As for the press release, take the rest as gospel at your own risk.
Under the statute, whenever there's a closed session, there are certain procedures and other disclosure requirements; we won't much go into specifics right now, but it's becoming clearer and clearer the regents didn't bother with them.
A press conference after the fact doesn't come within miles of satisfying the regents' legal responsibilities.
The regents are required by law to turn over closing statements from closed sessions on request, within a business day, according to the Open Meetings Compliance Board.
None have surfaced from Nov. 18 and 19. Lurie said in an email over a week later, there are none.
If not provided, law broken, end of story.
If none, law broken, end of story.
Minutes which record the open session convening, and then voting to hold the secret meeting must be prepared and approved.
If none, law broken, end of story.
There also has to be a summary of actions taken, including who voted on what and how.

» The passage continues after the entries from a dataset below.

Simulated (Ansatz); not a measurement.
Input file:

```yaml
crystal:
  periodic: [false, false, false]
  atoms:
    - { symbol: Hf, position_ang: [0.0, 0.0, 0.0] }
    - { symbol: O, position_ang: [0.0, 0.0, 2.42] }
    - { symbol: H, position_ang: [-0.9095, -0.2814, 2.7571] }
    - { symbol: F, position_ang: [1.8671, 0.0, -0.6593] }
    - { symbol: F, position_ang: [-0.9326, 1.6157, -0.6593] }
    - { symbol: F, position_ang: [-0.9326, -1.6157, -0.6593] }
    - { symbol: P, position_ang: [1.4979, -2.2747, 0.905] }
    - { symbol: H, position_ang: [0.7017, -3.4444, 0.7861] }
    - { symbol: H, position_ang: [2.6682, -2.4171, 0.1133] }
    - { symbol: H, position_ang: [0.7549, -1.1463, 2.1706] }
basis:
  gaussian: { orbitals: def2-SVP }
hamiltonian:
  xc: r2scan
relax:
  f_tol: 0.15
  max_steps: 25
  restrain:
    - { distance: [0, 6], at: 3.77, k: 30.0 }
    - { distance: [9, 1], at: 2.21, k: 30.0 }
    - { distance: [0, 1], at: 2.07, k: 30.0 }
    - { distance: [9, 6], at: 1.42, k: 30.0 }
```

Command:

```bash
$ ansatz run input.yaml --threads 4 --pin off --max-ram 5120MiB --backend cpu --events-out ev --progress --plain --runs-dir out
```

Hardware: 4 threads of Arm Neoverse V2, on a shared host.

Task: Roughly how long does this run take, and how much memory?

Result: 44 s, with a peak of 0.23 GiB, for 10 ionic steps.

If none, law broken, end of story.
The summary must be published in the minutes of the same date as the closed session or not later than the "next open session." That would be Dec. 7.
No summary, law broken, end of story.
But We Had Permission!
News reports had it that the "Attorney General" or "AG's office" told UM officials it was OK to have the secret meetings. The UM public relations department and university officials put it out in several flavors and have since told me - and the Baltimore Sun - they have "no further comment."
There's one problem with that: how the Open Meetings Act works.
No one in the Attorney General's Office should be providing advice on the Open Meetings Act except Ann MacNeille, the staff attorney for the Open Meetings Compliance Board.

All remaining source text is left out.